Upstate Forever has filed an appeal and a request for pre-litigation mediation in Pickens County circuit court in response to a decision by the Pickens County Planning Commission to approve a development at the base of the Glassy Mountain Heritage Trust Preserve in Pickens County.
Upstate Forever's goal is to have this controversial proposal remanded back to the Planning Commission for closer scrutiny and more public input.
The proposed development has been the subject of local outcry since it was first made public. Glassy Mountain, a rare geologic formation known as a “monadnock,” is a Pickens County icon. The SC Department of Natural Resources preserves 65 acres of the monadnock, the Glassy Mountain Heritage Preserve, as this landform is unusual in South Carolina and harbors several rare plant species. Glassy Mountain is surrounded by several large, privately-owned and rural or agrarian tracts that contribute significantly to the protection of the sensitive ecosystem that surrounds it and contribute to the viewshed.

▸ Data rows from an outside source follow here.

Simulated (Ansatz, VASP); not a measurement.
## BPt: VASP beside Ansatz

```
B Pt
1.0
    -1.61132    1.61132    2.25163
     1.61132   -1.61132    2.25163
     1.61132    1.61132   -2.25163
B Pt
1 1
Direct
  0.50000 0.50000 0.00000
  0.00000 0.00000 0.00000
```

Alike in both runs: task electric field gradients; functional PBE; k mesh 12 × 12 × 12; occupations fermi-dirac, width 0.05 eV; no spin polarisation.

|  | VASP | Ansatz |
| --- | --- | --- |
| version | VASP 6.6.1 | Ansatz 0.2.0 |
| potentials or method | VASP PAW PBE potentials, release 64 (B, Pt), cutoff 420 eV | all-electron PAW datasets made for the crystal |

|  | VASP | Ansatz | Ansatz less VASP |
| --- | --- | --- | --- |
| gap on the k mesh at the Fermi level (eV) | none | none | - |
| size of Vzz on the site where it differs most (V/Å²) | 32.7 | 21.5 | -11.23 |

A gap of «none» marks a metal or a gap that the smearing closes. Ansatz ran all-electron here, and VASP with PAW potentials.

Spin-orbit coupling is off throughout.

One of the surrounding tracts is slated for the development in question — a subdivision of 254 homes on 183 acres to be called the Summit at Glassy. The Pickens County Planning Commission unanimously approved the proposed development on Monday, June 12th. The Planning Commission stated that they had no grounds to oppose the development based on their current ordinances. Upstate Forever is appealing this decision.
Upstate Forever filed their appeal in conjunction with adjacent landowners Shelly Smith and Doug Hinkle. Upstate Forever, Smith and Hinkle are represented by J.J. Andrighetti of the Greenville law firm Kehl Culbertson Andrighetti LLC. The appeal is based on the Commission’s failure to consider several issues, including inadequate access roads.
“The road issue alone should have killed this project,” said Andrea Cooper, Upstate Forever’s Executive Director. “In order to meet the standards set out in the county’s own ordinance, either the developer or the taxpayers will have to spend a great deal of money to widen the two proposed access roads, North Glassy Mountain Road and Glassy Mountain Church Road. If the taxpayers foot that bill, they will be subsidizing the profits of a private developer with no return on their investment. Plus, widening either of those roads will completely change the character and development pattern in that community and based on the massive public outcry against this development, this is the last thing the community wants.”
In addition to the issue of inadequate access roads, this area is not identified as a target for growth in the County’s Comprehensive Plan, which articulates the citizens’ vision for their community. Rather, the area is designated to remain a combination of farmland and moderate to large lot residential. A gated community with 254 homesites is not consistent with what the citizens want.
“Our goal is to have the Planning Commission re-evaluate the project in light of this additional information. Unfortunately, a legal challenge is the only mechanism available to move us toward that goal. We applaud the county staff and their efforts to date and we look forward to resolving this issue in a manner satisfactory to all parties while protecting the rural character of the area and the treasure that is the Glassy Mountain Heritage Trust Preserve,” said Cooper.